Advertisement

Cromer - Police have vendetta

June 14, 2008|By DAN DEARTH

HAGERSTOWN - A Hagerstown city councilwoman said a recent traffic stop in which she was pulled over by an officer after allegedly speeding could be construed as evidence that she is the subject of a vendetta for questioning the necessity of a long-running city program.

Councilwoman Kelly S. Cromer said she believes some city officials, including members of the police department, want to harass her because she is trying to limit the number of city-owned vehicles that municipal employees are allowed to drive home from work.

Last month, Cromer suggested to the council that the city investigate the validity of the take-home vehicle program in the wake of rising gas prices.

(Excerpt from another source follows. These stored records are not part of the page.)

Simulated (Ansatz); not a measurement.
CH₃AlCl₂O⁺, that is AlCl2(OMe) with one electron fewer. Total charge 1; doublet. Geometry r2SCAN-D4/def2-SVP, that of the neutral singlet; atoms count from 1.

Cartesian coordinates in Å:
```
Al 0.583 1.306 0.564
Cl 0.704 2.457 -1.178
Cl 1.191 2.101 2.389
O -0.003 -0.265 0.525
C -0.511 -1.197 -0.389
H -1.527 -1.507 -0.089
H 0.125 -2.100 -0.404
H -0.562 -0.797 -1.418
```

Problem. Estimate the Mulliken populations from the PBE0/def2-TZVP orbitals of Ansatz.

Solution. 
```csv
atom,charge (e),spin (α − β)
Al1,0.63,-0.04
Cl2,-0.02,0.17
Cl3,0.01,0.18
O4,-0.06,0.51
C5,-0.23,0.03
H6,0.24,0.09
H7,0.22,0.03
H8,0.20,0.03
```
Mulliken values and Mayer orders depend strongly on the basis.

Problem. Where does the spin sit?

Police officers drive 19 of the 48 vehicles that are part of the city's take-home vehicle program, according to city records. The remaining 29 are driven by employees of the Public Works, Parks, Fire, Sewer, Water and Light departments.

Advertisement

Cromer, the wife of a former city police officer, said she doubted whether she was speeding when Officer Christopher Watt pulled her over May 26 after allegedly driving 43 mph in a 25-mph zone in the 100 block of South Walnut Street.

Cromer said she saw the officer while she was idling at a stoplight and, as a result, wouldn't have been speeding.

She contended that Watt singled her out from among two other drivers who were traveling at about the same speed.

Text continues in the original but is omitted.